The first concentration camp of the Nazi period was Dachau. It was reported in the media - one paper showed a swimming pool for inmates. It was twenty minutes walk from the centre of town. It wasn't hidden, and to begin with, people didn't see it as the brutal hell we know it as.
Dachau wasn't the place of routine brutality and slaughter it would develop into, when it opened in 1933.
It was seen by many normal Germans as essential in ridding the country of those they saw as trying to destroy it.
Everything later concentration camps (and death camps) would become, had its origin in Dachau.

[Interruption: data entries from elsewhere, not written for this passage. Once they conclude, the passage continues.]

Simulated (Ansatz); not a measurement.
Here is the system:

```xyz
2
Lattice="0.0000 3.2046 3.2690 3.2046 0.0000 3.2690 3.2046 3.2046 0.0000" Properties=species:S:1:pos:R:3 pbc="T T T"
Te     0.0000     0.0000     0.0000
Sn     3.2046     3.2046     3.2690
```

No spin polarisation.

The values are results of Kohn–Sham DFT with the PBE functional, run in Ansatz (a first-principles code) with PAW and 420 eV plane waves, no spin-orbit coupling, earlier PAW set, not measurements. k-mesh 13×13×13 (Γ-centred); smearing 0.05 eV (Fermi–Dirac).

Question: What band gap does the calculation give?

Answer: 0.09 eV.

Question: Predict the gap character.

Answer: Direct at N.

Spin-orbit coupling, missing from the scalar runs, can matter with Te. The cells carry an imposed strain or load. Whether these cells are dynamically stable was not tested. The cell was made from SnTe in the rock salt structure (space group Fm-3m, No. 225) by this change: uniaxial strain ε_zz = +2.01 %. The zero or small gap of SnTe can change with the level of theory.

To begin with, guards were murderously undisciplined - Theodor Eicke was charged with developing systems of *sustainable* cruelty, years before the pogrom of 1938.
Many Germans weren't afraid of Dachau to begin with, or the sub-camps that spring up nearby.
It was only as the regime tightened it's grip that the saying emerged,
"Lieber Gott, mach mich dumm, damit ich nicht nach Dachau kumm"
(God, make me dumb, so I don't go to Dachau.)
The point I'm making is this:
Dachau didn't appear like our notion of Dachau to begin with.
The concentration camps of the Nazis, in the beginning, looked significantly different to what they became.
Don't be afraid to draw comparisons. In fact, it's vital that we do.